The battery is warrantied for 8 years or 100k miles, so whatever happens in that period doesn’t matter as far as liability for replacements goes. Beyond that you start to see some degradation, but perhaps not as much you might imagine, especially when compared to general consumer device batteries.

TL:DR: Real-world data showed that Tesla battery degradation was less than 10% after over 160,000 miles (257,500 km)

Taken into consideration, this feels acceptable because:

  • I, like most people I’m guessing now won’t keep the car beyond 8 years old. We’ll finance it and give it back before then. People buying a car outright and owning beyond 8 years take their chances. That’s not for me.
  • ICE engine performance deteriorates over time. I don’t know what the figures are, but I do remember laughing whilst watching programmes like Wheeler Dealer where they measured the power of old cars they’d bought and the power they output was sometimes about half of the claimed original, so it’s a different dimension of entropy.
  • There’s way more than enough range in them. I’d be quite able to live with half the range if I had to without serious consequence. Losing up to 10% of capacity for a 160k mile car does not concern me particularly.

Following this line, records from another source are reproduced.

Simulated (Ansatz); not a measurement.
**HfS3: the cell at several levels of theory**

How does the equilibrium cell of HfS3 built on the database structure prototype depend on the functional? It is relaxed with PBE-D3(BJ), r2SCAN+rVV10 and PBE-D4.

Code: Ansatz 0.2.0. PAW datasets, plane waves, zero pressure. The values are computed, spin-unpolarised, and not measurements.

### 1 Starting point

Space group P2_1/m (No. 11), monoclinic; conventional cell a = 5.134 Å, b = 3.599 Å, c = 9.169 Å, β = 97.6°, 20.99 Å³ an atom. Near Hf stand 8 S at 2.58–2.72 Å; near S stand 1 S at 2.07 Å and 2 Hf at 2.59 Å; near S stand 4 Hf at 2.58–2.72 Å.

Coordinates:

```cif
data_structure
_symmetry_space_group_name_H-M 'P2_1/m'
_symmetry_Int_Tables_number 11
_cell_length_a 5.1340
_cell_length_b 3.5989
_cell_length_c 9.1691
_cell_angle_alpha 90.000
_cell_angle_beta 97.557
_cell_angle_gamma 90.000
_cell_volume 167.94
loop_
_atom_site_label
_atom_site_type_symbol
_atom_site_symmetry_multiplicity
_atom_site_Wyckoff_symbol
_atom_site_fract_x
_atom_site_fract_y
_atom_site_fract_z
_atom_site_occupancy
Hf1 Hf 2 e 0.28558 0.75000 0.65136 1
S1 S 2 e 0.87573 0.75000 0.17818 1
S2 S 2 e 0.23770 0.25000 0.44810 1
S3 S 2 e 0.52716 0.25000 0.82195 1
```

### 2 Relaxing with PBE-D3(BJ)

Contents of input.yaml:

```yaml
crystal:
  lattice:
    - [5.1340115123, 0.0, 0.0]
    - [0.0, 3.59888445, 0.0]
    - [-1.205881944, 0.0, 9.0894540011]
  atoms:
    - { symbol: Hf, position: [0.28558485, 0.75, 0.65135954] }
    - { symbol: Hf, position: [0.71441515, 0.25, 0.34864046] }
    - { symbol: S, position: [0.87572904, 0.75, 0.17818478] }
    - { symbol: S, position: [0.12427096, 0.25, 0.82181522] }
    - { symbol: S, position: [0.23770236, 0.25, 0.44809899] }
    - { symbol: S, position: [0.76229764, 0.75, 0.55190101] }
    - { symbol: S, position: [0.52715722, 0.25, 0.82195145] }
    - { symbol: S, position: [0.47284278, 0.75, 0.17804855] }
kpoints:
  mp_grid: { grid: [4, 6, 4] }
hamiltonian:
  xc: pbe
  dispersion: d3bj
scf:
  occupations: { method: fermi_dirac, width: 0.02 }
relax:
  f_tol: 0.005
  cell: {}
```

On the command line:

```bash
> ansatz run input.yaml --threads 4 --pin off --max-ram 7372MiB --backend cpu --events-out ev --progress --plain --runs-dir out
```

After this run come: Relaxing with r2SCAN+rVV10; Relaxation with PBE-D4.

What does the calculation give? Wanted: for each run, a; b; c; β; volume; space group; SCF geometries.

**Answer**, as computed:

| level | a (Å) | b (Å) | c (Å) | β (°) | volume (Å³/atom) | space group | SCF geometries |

Though of course, asking someone to take on the liability of an aging battery in a well used car is not great, for them or the environment currently. But considering battery technology is improving at a rapid rate, I hope that there will be better solutions soon for long-lived cars, i.e. cheaper battery swap options, i.e. perhaps being able to trade your worn battery for a refurbished one for a reasonable amount.